CleanMissingData

class CleanMissingData.CleanMissingData(cleaningMode='Mean', customValue=None, inputCols=None, outputCols=None)[source]

Bases: mmlspark.Utils.ComplexParamsMixin, pyspark.ml.util.JavaMLReadable, pyspark.ml.util.JavaMLWritable, pyspark.ml.wrapper.JavaEstimator

Removes missing values from input dataset.

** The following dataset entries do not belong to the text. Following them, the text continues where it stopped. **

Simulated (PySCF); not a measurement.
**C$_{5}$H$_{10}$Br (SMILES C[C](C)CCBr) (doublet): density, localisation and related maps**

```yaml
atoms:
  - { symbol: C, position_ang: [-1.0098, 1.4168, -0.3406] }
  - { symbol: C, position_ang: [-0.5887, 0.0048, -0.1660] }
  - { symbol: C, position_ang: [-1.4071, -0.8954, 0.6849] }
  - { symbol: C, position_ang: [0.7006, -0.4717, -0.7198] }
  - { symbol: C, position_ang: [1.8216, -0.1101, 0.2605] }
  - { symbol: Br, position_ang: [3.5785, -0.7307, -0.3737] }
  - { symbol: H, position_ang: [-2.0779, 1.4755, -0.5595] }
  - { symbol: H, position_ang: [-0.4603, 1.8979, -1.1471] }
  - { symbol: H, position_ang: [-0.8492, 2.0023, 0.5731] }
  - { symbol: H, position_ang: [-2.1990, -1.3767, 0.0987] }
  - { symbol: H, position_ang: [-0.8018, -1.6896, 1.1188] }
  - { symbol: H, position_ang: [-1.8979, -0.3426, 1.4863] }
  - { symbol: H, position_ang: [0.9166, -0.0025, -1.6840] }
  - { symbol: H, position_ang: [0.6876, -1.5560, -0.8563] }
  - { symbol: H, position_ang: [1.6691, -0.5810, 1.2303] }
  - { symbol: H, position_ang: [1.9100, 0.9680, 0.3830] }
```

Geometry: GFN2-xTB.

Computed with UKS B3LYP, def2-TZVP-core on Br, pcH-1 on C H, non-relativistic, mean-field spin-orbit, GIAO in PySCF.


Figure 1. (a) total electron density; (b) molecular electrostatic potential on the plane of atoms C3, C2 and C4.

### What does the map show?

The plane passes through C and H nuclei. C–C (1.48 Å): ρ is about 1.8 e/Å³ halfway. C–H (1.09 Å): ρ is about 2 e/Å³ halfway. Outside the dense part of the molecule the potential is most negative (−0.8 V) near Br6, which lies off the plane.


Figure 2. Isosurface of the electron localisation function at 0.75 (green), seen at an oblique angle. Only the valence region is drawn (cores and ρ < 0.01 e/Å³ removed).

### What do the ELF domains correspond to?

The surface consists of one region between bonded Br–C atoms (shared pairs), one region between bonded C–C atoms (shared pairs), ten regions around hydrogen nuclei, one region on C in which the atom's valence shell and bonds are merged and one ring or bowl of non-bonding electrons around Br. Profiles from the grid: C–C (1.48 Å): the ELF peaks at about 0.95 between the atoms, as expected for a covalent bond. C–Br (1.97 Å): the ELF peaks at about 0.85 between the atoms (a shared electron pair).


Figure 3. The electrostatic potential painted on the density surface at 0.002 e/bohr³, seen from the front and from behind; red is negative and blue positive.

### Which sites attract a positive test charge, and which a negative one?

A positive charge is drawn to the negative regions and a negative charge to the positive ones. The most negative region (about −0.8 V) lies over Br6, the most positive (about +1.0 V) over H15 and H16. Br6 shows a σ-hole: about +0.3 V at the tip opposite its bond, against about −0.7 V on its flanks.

The following modes are supported:

  • Mean - replaces missings with the mean of fit column
  • Median - replaces missings with approximate median of fit column
  • Custom - replaces missings with custom value specified by user

For mean and median modes, only numeric column types are supported, specifically:

  • int
  • long
  • float
  • double

For custom mode, the types above are supported and additionally:

  • str
  • bool
Parameters:
  • cleaningMode (str) – Cleaning mode (default: Mean)
  • customValue (str) – Custom value for replacement
  • inputCols (list) – The names of the input columns
  • outputCols (list) – The names of the output columns
getCleaningMode()[source]
Returns:Cleaning mode (default: Mean)
Return type:str
getCustomValue()[source]
Returns:Custom value for replacement
Return type:str
getInputCols()[source]
Returns:The names of the input columns
Return type:list
static getJavaPackage()[source]

Returns package name String.

getOutputCols()[source]
Returns:The names of the output columns
Return type:list
classmethod read()[source]

Returns an MLReader instance for this class.

setCleaningMode(value)[source]
Parameters:cleaningMode (str) – Cleaning mode (default: Mean)
setCustomValue(value)[source]
Parameters:customValue (str) – Custom value for replacement
setInputCols(value)[source]
Parameters:inputCols (list) – The names of the input columns
setOutputCols(value)[source]
Parameters:outputCols (list) – The names of the output columns
setParams(cleaningMode='Mean', customValue=None, inputCols=None, outputCols=None)[source]

Set the (keyword only) parameters

Parameters:
  • cleaningMode (str) – Cleaning mode (default: Mean)
  • customValue (str) – Custom value for replacement
  • inputCols (list) – The names of the input columns
  • outputCols (list) – The names of the output columns
class CleanMissingData.CleanMissingDataModel(java_model=None)[source]

Bases: mmlspark.Utils.ComplexParamsMixin, pyspark.ml.wrapper.JavaModel, pyspark.ml.util.JavaMLWritable, pyspark.ml.util.JavaMLReadable

Model fitted by CleanMissingData.

This class is left empty on purpose. All necessary methods are exposed through inheritance.

static getJavaPackage()[source]

Returns package name String.

classmethod read()[source]

Returns an MLReader instance for this class.